Up until the 1910s, schoolhouses were the largest public buildings in an area, serving as meeting centers, town halls, places to celebrate and mourn. People were born in the schoolhouse and died in the schoolhouse. And until the ‘50s, they were the center of communal life. From the age of 5 or 6 up until a child turned 18, they were educated in the same building, by the same teacher, with the same friends and family.

“This was an important part of growing up, and it was more nuclear,” Pierucci said. “It’s difficult for people to understand the importance of public schools for the creation of a community.”

But he hopes his book will change that. Lake County Schoolhouses is part of the “Images of Arcadia” series, which is basically “a history lover’s picture book,” Pierucci said. The book features both images and text.

Though the pictures are plentiful, the words are just as important. It’s easy enough to look at a picture and pick up on surface-level details like date and the age of the kids. It’s another thing entirely to delve into what that photo means for the community at large. “The challenge was to understand what the pictures were about and what they said,” Pierucci said.

The ways in which people chose to educate their children said quite a bit about an area and about the struggles unique to that community. “You really can’t understand the history of schools without learning also about the history of the area,” Pierucci said. “People who would want to buy my book, if they’re going to expect a picture book with captions, that’s not what they’re going to get. They’re going to get a history and a story.”

Acquiring the photographs was the easier part of the process, thanks to a man named Henry Mauldin, who had collected and organized pictures for the museums in the ‘50s, ‘60s and ‘70s. But the photos had yet to be published — until now. “It’s not enough just to gather photographs and go around and gives presentations on them,” Pierucci said. But when they’re printed in a book, “it becomes part of the collective knowledge in the area.”

Photographs do have their drawbacks though. While “Lake County Schoolhouses” features a small section on segregation and racism, Pierucci had wanted to address the heavy subject more. But people didn’t take pictures relating to the topic, for obvious reasons.
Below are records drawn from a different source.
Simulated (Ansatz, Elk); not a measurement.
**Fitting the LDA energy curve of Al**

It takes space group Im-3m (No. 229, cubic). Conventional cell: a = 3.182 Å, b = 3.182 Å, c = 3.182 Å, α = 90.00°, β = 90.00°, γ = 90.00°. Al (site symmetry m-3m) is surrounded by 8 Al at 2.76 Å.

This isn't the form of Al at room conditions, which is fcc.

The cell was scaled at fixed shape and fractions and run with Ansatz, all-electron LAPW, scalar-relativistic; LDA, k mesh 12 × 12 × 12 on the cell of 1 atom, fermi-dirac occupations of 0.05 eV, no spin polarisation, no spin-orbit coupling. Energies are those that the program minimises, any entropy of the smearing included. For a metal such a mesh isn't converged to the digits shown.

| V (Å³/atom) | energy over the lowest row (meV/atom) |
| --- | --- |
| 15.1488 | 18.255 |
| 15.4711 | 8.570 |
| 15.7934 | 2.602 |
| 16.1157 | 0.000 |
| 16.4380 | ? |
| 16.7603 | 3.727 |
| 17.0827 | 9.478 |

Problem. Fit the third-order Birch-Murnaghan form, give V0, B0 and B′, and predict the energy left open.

Still, he hopes readers leave the book with the understanding that, like the rest of the country, education in Lake County “didn’t always mean education for all,” he said, adding, “But the community had their own struggles. They made their own system that fit the rural character of the area.”

Mauldin had also done a significant amount of footwork on the subject of Lake County education when he created a booklet on the topic in 1977. He’d gone through the minutes of countless Board of Supervisors meetings (BOS) — a BOS meeting was required every time a new school was introduced — plus yearly records from Sacramento, which detailed education in Lake County.

Pierucci, too, dove into state and local government records, newspaper articles and court documents. It took a year for the book to come together. The result, Pierucci hopes, is a reading experience that transports the reader back in time, much like first stepping into the Lower Lake Schoolhouse Museum, when you feel as though you’ve found yourself in a different era. “I hope the book captures a similar essence of what it’s like to walk into the building for the first time,” he said.

Lake County Schoolhouses will be available for purchase beginning Sunday at Lakeport’s Historic Courthouse Museum and the Lower Lake Historic Schoolhouse Museum. Over the month of July, Pierucci will be having book signings at the following times and locations: July 8, 6-8 p.m. at the schoolhouse museum; July 9, 2-4 p.m. at the Courthouse Museum; July 16, 2-4 p.m. at the Lakeport library; and July 17, 3-5 p.m. at the Gibson Museum in Middletown.

Books will also be available for purchase at the signings. Proceeds from books sold at the museums or signings will go to the various nonprofits supporting the museums.